Module 3 Summary

Summary
This page summarizes the topics discussed in this module.


Copper cable carries information using electrical current. The electrical specifications of a cable determines the kind of signal a particular cable can transmit, the speed at which the signal is transmitted and the distance the signal will travel.

An understanding of the following electrical concepts is helpful when working with computer networks:

• Voltage – the pressure that moves electrons through a circuit from one place to another

• Resistance – opposition to the flow of electrons and why a signal becomes degraded as it travels along the conduit

• Current – flow of charges created when electrons move

• Circuits – a closed loop through which an electrical current flows

Circuits must be composed of conducting materials, and must have sources of voltage. Voltage causes current to flow, while resistance and impedance oppose it. A multimeter is used to measure voltage, current, resistance, and other electrical quantities expressed in numeric form.

Coaxial cable, unshielded twisted pair (UTP) and shielded twisted pair (STP) are types of copper cables that can be used in a network to provide different capabilities. Twisted-pair cable can be configured for straight through, crossover, or rollover signaling. These terms refer to the individual wire connections, or pinouts, from one end to the other end of the cable. A straight-through cable is used to connect unlike devices such as a switch and a PC. A crossover cable is used to connect similar devices such as two switches. A rollover cable is used to connect a PC to the console port of a router. Different pinouts are required because the transmit and receive pins are in different locations on each of these devices.

Optical fiber is the most frequently used medium for the longer, high-bandwidth, point-to-point transmissions required on LAN backbones and on WANs. Light energy is used to transmit large amounts of data securely over relatively long distances The light signal carried by a fiber is produced by a transmitter that converts an electrical signal into a light signal. The receiver converts the light that arrives at the far end of the cable back to the original electrical signal.

Every fiber-optic cable used for networking consists of two glass fibers encased in separate sheaths. Just as copper twisted-pair uses separate wire pairs to transmit and receive, fiber-optic circuits use one fiber strand to transmit and one to receive.

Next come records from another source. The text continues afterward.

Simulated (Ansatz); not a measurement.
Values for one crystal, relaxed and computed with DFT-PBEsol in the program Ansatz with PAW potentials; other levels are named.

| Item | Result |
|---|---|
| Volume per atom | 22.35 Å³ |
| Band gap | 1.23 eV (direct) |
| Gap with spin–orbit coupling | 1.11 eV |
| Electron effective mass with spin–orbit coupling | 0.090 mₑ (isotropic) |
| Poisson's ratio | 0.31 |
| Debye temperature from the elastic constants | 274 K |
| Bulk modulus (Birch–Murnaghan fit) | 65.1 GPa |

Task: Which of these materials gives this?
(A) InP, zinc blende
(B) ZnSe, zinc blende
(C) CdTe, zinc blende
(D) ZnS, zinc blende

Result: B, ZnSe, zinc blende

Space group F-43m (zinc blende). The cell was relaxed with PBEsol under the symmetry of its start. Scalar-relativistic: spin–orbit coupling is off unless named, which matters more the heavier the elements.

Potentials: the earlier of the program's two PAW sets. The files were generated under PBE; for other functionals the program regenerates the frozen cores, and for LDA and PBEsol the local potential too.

The part of an optical fiber through which light rays travel is called the core of the fiber. Surrounding the core is the cladding. Its function is to reflect the signal back towards the core. Surrounding the cladding is a buffer material that helps shield the core and cladding from damage. A strength material surrounds the buffer, preventing the fiber cable from being stretched when installers pull it. The material used is often Kevlar. The final element is the outer jacket that surrounds the cable to protect the fiber against abrasion, solvents, and other contaminants.

The laws of reflection and refraction are used to design fiber media that guides the light waves through the fiber with minimum energy and signal loss. Once the rays have entered the core of the fiber, there are a limited number of optical paths that a light ray can follow through the fiber. These optical paths are called modes. If the diameter of the core of the fiber is large enough so that there are many paths that light can take through the fiber, the fiber is called multimode fiber. Single-mode fiber has a much smaller core that only allows light rays to travel along one mode inside the fiber. Because of its design, single-mode fiber is capable of higher rates of data transmission and greater cable run distances than multimode fiber.

Fiber is described as immune to noise because it is not affected by external noise or noise from other cables. Light confined in one fiber has no way of inducing light in another fiber. Attenuation of a light signal becomes a problem over long cables especially if sections of cable are connected at patch panels or spliced.

Both copper and fiber media require that devices remains stationary permitting moves only within the limits of the media. Wireless technology removes these restraints. Understanding the regulations and standards that apply to wireless technology will ensure that deployed networks will be interoperable and in compliance with IEEE 802.11 standards for WLANs.

A wireless network may consist of as few as two devices. The wireless equivalent of a peer-to-peer network where end-user devices connect directly is referred to as an ad-hoc wireless topology. To solve compatibility problems among devices, an infrastructure mode topology can be set up using an access point (AP) to act as a central hub for the WLAN. Wireless communication uses three types of frames: control, management, and data frames. To avoid collisions on the shared radio frequency media WLANs use Carrier Sense Multiple Access/Collision Avoidance (CSMA/CA).

WLAN authentication is a Layer 2 process that authenticates the device, not the user. Association, performed after authentication, permits a client to use the services of the access point to transfer data.